Dear Editor,
I was dismayed at the headline in Sunday February 24 Kaieteur News “Police release photos of Buxton gang members”; here we go again, linking Buxton to any and every serious criminal activity. Do the journalists or authorities know for a fact that these ‘gunmen’ are from Buxton?
What were the criteria used to determine that? Were they born in Buxton? Do they live in Buxton? If so why not go to their home addresses? Given that four have aliases and one is unknown, how do the police know that they’re from Buxton? In what way are they marked out as Buxtonians as the headline implies?
If I were to stretch credibility and be charitable to Kaieteur News I could conclude that in the rush to sensationalise their story they have inadvertently stirred up further antipathy towards the beleaguered people of Buxton. I however suspect a darker agenda at play, after all the mistreatment and abuse meted out to the people of Buxton has been aired in a number of quarters. It seems open season has well and truly been declared upon Buxton. Let’s look at some recent events:- A heavily pregnant teenager is apparently kidnapped. No one in authority seems willing or able to do much about this.
A fifteen-year-old school girl is arrested and detained for three days. Young children are being picked up and threatened by personnel from the joint services. Women complain of harassment from the joint services personnel
A Rastafarian is arrested and bundled into a pickup. He is assaulted and has his locks cut off by the Joint Services.Property is destroyed, farmlands are bulldozed, houses are raided without warrants. Dawn King, an ex police officer with twenty-four years service, is arrested and detained. Her crime? Speaking up for the human rights and dignity of the people of Buxton. Joint services personnel allegedly threaten to shoot her husband.
People are being routinely ‘arrested’ and subjected to horrendous treatment by the joint services. This is not policing, this is terrorism. What has Buxton done to deserve this?
Everyone should be afforded the protection of the state; a person is innocent until proven guilty, to criminalise an entire community for the alleged transgression of a few is illegal and morally reprehensible. It is akin to the tactics used by the Gestapo in World War Two under the Nazis. It is a form of collective ‘Waterboarding’.

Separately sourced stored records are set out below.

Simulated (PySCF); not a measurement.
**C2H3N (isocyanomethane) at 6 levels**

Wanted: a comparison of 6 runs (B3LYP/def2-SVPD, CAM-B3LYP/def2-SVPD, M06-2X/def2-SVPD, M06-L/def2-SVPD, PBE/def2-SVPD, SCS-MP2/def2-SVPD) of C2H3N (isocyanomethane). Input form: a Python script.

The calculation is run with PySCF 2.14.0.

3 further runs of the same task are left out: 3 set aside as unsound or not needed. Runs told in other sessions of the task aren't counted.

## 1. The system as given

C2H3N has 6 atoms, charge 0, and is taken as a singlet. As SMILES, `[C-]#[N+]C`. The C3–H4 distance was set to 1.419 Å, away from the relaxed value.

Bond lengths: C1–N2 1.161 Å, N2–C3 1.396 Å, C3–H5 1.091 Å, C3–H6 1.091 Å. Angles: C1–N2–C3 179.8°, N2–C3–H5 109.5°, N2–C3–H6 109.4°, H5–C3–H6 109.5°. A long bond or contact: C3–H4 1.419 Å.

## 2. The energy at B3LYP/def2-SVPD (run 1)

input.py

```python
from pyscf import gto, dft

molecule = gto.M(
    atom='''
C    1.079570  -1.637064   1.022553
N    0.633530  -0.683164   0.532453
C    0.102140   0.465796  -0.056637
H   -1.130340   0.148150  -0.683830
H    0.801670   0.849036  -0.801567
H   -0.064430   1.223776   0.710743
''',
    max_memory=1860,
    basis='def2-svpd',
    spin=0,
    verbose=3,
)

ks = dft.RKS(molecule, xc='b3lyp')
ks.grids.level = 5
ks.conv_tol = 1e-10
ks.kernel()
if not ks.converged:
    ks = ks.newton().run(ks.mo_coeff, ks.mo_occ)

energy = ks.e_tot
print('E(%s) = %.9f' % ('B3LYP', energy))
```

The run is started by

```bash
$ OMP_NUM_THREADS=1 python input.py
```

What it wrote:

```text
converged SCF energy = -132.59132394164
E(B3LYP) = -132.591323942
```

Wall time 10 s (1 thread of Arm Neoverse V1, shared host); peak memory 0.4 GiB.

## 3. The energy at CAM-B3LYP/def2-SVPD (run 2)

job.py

It is therefore time for the PNCR to openly take to the streets in support of the many, many decent hard-working people of Buxton and to protest against the Gestapo-like tactics of the joint services aided and abetted by the PPP regime against the law abiding people of Buxton.
Yours faithfully,
Colin Bascom
Editor’s note
We never received the press release on which the report in the Kaieteur News was based and both the police and the army deny issuing any such release so it is not clear where it emanated from or whether it refers to the men in the photographs as being from Buxton. A Chronicle display of the same photographs on Saturday, February 23 indicated that the men were wanted by the police but did not say where they came from.